Alita Resources posts A$2.3 m half-year profit after asset sale windfall fades

SGX Filings
2025/12/17

Alita Resources Limited reported a net profit after tax of A$2.31 million for the six months ended Dec 31 2024, down 98.4 per cent year-on-year from A$146.14 million. The prior-period bottom-line had been inflated by a one-off gain from the divestment of its Bald Hill lithium operations, which distorted comparatives.

Earnings per share slipped to 0.16 Australian cent from 9.90 cents a year earlier. The board did not declare an interim dividend, unchanged from the previous year.

The latest interim performance reflects the group’s transition to a non-operating status following the November 2023 sale of subsidiaries Tawana Resources and Lithco No. 2. From continuing operations, pre-tax profit came in at A$1.28 million versus a pre-tax loss of A$4.10 million a year ago, driven mainly by A$2.21 million in finance income from interest on funds held in escrow. There was no contribution from discontinued operations this half, compared with a A$150.24 million post-tax profit a year earlier that included the Bald Hill disposal gain.

Administrative, compliance and regulatory costs totalled A$0.94 million, lower than the A$2.34 million booked in the previous corresponding period, reflecting a pared-back operating structure. Finance expenses were nil, following the extinguishment of borrowings after the asset sale.
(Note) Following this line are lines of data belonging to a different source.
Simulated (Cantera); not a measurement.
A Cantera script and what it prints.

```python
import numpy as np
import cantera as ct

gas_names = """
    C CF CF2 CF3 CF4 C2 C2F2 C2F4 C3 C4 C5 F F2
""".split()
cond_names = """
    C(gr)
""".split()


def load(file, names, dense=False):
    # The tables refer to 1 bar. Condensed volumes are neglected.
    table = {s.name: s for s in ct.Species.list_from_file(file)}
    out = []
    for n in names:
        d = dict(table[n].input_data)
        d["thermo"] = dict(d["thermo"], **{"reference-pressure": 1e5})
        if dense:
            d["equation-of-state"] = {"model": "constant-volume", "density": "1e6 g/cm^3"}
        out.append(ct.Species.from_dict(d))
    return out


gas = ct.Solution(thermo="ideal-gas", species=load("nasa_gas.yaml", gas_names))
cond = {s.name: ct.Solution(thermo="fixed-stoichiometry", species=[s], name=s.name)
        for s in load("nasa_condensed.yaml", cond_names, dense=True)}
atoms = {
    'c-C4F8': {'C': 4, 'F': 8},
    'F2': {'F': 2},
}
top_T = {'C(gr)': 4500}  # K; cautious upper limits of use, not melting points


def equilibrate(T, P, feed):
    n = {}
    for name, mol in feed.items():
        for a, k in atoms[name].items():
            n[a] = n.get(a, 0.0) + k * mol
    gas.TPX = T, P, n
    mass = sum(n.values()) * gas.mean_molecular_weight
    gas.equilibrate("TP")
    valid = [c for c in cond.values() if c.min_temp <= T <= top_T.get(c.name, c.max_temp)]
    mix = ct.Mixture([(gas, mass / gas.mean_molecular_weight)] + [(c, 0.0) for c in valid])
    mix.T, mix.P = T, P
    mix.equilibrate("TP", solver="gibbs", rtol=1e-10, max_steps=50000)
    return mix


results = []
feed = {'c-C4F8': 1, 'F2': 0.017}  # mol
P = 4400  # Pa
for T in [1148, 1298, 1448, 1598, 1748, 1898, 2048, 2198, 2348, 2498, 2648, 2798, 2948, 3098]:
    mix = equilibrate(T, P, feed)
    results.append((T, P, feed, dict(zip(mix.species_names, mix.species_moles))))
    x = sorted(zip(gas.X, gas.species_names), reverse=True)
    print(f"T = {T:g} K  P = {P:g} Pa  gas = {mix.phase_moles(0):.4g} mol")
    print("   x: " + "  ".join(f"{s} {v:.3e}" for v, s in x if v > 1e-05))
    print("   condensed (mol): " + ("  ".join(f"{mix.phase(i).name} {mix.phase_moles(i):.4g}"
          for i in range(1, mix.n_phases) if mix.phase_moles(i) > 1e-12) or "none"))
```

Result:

Post-period, the company secured a A$2.0 million loan facility from Mineral Resources (MinRes) on Oct 10 2025 to cover ongoing compliance and management expenses while it works to resolve legacy tax assessments with the Australian Taxation Office. Alita is also pursuing the release of A$100.34 million currently held in escrow pending finalisation of these tax matters—cash that management expects will underpin future corporate initiatives once unlocked.

With no operating segments following the divestment of its mining interests, the board said it is reassessing strategic options to reposition the company. It continues to engage advisers on complex tax issues covering fiscal years 2019 to 2024 and has resumed dialogue with shareholders and stakeholders as it explores new directions.